As the launch date for the release of A Month of Italy: Rediscovering the Art of Vacation book draws near (it's July 3rd, by the way), I thought it might be be enjoyable for you to have a sneak peak at the Preface. If you like it, feel free to send it to about 4,000 of your friends. If you hate it, well, keep it to yourself. Pretend you never saw it. Just go on about your business. And to all you beautiful people out there (whether you like my book or not), keep doing what makes you you!
Preface
The morning sun is strong now but partially shielded by tall medieval buildings. I rest casually in the shade on old stone steps with no schedule, no plan, and not an ounce of hurry left in my body. It feels strange. I strain to remember if I’ve ever felt this way before. In childhood, perhaps, but such memories are hidden beneath the dusty veil of time.
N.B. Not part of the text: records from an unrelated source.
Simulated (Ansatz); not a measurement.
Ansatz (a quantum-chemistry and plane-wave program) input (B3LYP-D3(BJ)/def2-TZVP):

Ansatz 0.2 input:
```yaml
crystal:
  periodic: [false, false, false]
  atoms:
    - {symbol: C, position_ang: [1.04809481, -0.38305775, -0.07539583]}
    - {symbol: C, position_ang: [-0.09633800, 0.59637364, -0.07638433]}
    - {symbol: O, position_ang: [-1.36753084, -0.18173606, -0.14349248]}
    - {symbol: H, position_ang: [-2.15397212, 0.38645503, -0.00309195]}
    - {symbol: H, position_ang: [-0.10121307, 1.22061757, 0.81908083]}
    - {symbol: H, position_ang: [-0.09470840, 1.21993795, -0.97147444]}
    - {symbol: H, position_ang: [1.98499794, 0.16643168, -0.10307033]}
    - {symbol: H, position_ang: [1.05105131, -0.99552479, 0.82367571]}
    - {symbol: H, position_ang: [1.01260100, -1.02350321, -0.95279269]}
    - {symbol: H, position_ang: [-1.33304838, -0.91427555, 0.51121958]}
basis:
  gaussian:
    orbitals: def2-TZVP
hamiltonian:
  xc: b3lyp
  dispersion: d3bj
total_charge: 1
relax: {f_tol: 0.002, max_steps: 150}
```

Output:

A wedding party is kibitzing about the steps on which I sit, breaking up and heading for some tour buses somewhere. I know this because one of the boys yelled it loudly, as if in command of the group, which perhaps he is. One young lady, in the early bloom of her maturity and obviously intending to be sexy, is wearing a dress so tight old women shake their heads while young men find reasons to stop and turn. She pulls self-consciously at the shortness of it in a vain attempt to cover more of herself. I can tell she won’t wear it again, and smile, thinking that virtue has found her through embarrassment. Or perhaps she simply hasn’t struck the right chord, struggling as she is in the space between a girl and a woman.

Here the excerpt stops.